It is one thing to be able to contribute to humankind in challenging work, but that ability is worthless if you can’t demonstrate it. Drucker would have said that it is a societal obligation to make it so. That is, for the maximum number of others to know about and to take advantage of your contributions.

Drucker learned from his work with General Motors he could contribute to organizations from his knowledge and methods of analysis. Yet, he did not advance in academia in the usual fashion and his success with organizations as a consultant and as an academic was not achieved in the ordinary way. Fortunately, the ideas and methodology he used was effective in reaching the pinnacle of his profession.

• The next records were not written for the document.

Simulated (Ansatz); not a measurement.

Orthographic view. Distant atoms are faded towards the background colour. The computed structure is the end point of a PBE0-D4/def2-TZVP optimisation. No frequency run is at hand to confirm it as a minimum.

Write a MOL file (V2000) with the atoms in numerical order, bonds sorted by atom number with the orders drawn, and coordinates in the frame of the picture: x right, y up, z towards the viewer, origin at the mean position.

The methodology Drucker used to achieve

The usual steps recommended for academic success and an eventual “Father of Modern Management” would probably be, completion of a terminal degree in management, that is a doctorate; then acquisition of a “tenure track” position at a top research university. Drucker started by obtaining a PhD in law, not management.

In US academia, a “tenure track” position is one that leads to tenure at a university and is not a temporary or contract position. A tenured position is a contract of lifetime employment with the university. The professor can only be terminated for a serious offense such as “moral turpitude” which covers sins from sexual harassment through to first degree murder.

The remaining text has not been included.